Robot hardware might need to be agile, safety related software development probably shouldn't be Agile, and desktop-centric OSes and toolsets may or may not be appropriate as the runtime environment for the control systems in question. But try telling that to management, and it's probably a career-limiting move.
"Management" generally aren't listening. Yet.
"E.g. Wasn't there a recent US court case involving a robot and a fatality, reported here (with an extended discussion) and presumably elsewhere?"
I don't recall that hacking was involved in that particular incident.
But - it was exactly the type of action that could be caused by someone hacking in to the control.
To be fair, any such incident is supposed to be impossible as robots having people in dangerously close proximity are supposed to be locked out and de-powered at hardware level and by no means controllable online. Which is not to say "normal" production couldn't be screwed with, but this should not be relevant to accidents...
"robots having people in dangerously close proximity are supposed to be locked out and de-powered at hardware level"
That's fine by me, but I suspect it's considered a rather dated approach in some places e.g. in the rarefied atmosphere of the management offices and boardrooms, where consequences are things that other people pay for.

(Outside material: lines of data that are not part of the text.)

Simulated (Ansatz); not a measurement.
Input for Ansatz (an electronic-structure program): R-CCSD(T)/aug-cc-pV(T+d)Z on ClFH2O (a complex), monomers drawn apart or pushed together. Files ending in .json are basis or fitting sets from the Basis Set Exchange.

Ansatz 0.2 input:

This from page 6 of the Trend Micro report quoted in the article:
"Industrial robots are traditionally designed to operate in a cage, physically separated from where humans work. However, vendors are introducing various models of collaborative robots (co-bots) that are able to work in physical proximity to humans (e.g., ABB’s YuMi, FANUC’s CR-35iA, 13 and various models by Universal Robots; see Figure 3)."
[Fwiw: ABB's YuMi isn't a classical ABB production-line robot; it's a little bit bigger than some of the tabletop robots I've seen used as toys or for training. Can't comment on the others mentioned.]
So you buy a robot so you dont have to pay for someone's wages only to discover to run it securely you have to employ someone who will be as expensive as the staff you have replaced!
We live in a post capitalist world because the capitalists have got all the money but refuse to invest in the post that holds their world up.
Air gap
Air gap
And glue in the USB ports
My boss thinks I'm crazy , but one servo lag parameter changed... and you get the example in the video.
Actually a fun example would be changing the speed parameters for when the machine puts a thread in a hole, so instead of the efficent cutting it normally does, it "pulls" on the thread thus weakening the thread structure.... sounds tiny does'nt it....... but that thread is designed to take 50 lbs of force but now it couldn't manage 10 lbs.... and your brakes fall apart at 80mph when you press the pedal....
"Nice factory you got here. Be a shame if one of those 'bots was to go crazy and start wacking people with some of the metal it's supposed to be working on. What you need is some sort of protection against that happening..."
Not just violent pranksters looking to cause trouble.
Legal note.
This is extortion, not blackmail. Extortion is where you threaten to do (or not do) something to someone directly. Blackmail is where you threaten to reveal (or not) something to a third party.
When robotics and other embedded systems were first implemented, the Internet didn't exist beyond Usenet and mostly computer geeks and engineers were the only ones on the net.
I wrote some embedded systems over 25 years ago and networking wasn't even an issue. Today those same systems are connected to a pc/server that connects to the web.
So a lot of the infrastructure is ripe for security threats.
Sadly I can actually believe that.
Eliminate the "annual service visit" and allow continuous monitoring. Even better (for PHB) you can eliminate the light on the front panel that says "request service call. Machine needs attention" as well.
In fact while we're at it we can do remote updates in case we need to upgrade (or rather the customer pays for an upgrade) to the software. No authentication needed as no one else knows what it's for or even if it's on the net.
All at the minor cost of creating yet another gaping wide door into the machines core software.
The road to Hell is not paved with good intentions. It's paved with "convenience."
"Industrial robots are frequently exposed to the internet, creating a security risk .. a hacker might be able to alter the control system .. Five years ago all this would have come as a nasty shock"
Only if you've been in a coma since 2003 or 1997.
"There is simply no way, as this report shows, to stop cybercriminals from finding ways into manufacturing plants and other industrial facilities via the Internet.
There is you fucking retard, don't connect your industrial facilities to the Internet.
"don't connect your industrial facilities to the Internet."
Respect stupid! Stupid exists, Stupid is always there,... waiting. The person you least expect is capable of becoming Stupid.
Encrypt everything, use strong keys, limit the access. Set up your robots so they can't interact with people, then airgap everything. Physically control access to everything, and you still have to check everything for stupid. Cause stupid has a laptop/mobile phone, and then all your hard work is on the Internet. Hell, stupid may even be paid to do it (probably not though)
Saw a few months ago stupid with RDP server, user name and password the same on the Internet. cause it would save their accountant a bit of time.
It was only their orders,client history, and council approvals that got encrypted.
Good Luck! Against Stupid..... we all need it!